5. METHODS

6. RESULTS

This exposition looked at how the mental images are connected to the production of space. It approached mental images as manifestations of the lived space, one of the components of Lefebvre's spatial triad.


A dataset of 37 mental images was analysed in the exposition by means of thematic coding and morphological analysis. The findings support two main claims:


  1. The way we remember space is active and transformative. We re-organise and re-imagine the space, creating our own coherent and legible environments, even if the physical space does not have enough cues to support this process. Body and senses play an important role in this process: in the absence of physical elements that help produce a strong mental image, the students organised their mental representations of space around embodied and sensory experiences.

  2. Movement in space affects the morphology of the mental representation. The more we move in the space, the more we understand the space as a coherent whole rather than a collection of connected or disconnected physical elements. Certainly, it helps us navigate the space better, but it also creates a foundation for a more active engagement with the space which can be seen as a form of appropriation or an alternative way of production of space.


Seen through the lens of these findings, the lived space of Lefebvre's triad (1991) is a space of potentialities — strategies and tactics that can subvert the dominant spatial order of the conceived space. Strategies as subtle as walking (Certeau, 1984) or more proactive such as tactical urbanism are examples of creative appropriation that highlight the role of citizens as producers of urban space (Rantanen & Faehnle, 2008).
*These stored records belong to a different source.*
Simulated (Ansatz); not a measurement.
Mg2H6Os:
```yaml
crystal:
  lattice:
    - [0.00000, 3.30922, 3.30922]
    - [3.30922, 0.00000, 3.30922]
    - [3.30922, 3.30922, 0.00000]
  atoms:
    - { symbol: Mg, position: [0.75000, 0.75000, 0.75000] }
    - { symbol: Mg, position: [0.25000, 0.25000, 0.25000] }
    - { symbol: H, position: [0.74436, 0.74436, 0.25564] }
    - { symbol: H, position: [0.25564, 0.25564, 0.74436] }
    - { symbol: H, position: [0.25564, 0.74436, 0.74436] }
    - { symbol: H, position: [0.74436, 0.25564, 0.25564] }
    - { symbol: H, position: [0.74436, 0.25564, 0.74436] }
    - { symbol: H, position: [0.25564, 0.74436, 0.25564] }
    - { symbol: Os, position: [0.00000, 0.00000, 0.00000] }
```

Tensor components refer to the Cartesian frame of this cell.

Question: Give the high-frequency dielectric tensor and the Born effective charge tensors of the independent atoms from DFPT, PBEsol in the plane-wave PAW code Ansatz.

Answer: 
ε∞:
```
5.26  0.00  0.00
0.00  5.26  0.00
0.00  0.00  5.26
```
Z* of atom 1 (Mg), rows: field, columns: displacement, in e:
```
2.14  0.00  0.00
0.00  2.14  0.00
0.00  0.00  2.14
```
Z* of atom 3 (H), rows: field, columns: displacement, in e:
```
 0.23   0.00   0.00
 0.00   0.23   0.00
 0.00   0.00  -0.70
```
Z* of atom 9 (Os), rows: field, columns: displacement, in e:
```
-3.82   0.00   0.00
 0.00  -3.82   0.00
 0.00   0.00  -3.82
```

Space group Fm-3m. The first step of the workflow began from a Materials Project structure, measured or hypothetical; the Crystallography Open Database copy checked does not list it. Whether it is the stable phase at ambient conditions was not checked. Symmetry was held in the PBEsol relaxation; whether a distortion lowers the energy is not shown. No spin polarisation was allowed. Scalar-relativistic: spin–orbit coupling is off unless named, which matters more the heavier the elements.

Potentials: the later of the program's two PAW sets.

By bringing the lived space to the attention of urban planning professionals and environment-behaviour scholars, this exposition argues against spatial determinism in planning practices:


Design and Planning professionals have long been influenced by belief in a physically and spatially deterministic power over people and the environment, a belief that their representations of space become space (Wolf & Mahaffey, 2016, p. 59). 


It suggests that distorted, inconsistent and idiosyncratic mental images are more than a reduced schema of a physical environment. They support alternative re-imagining and catalyse the process of creative appropriation, enabling bottom-up urban transformation.


Methodologically, the exposition demonstrated the possibility of working with an unstructured set of mental images with the help of qualitative analysis techniques to analyse the connections between map, space and body. This method can be further expanded by combining map drawings with in-depth interviews and by including a wider sample of people into the scope of research.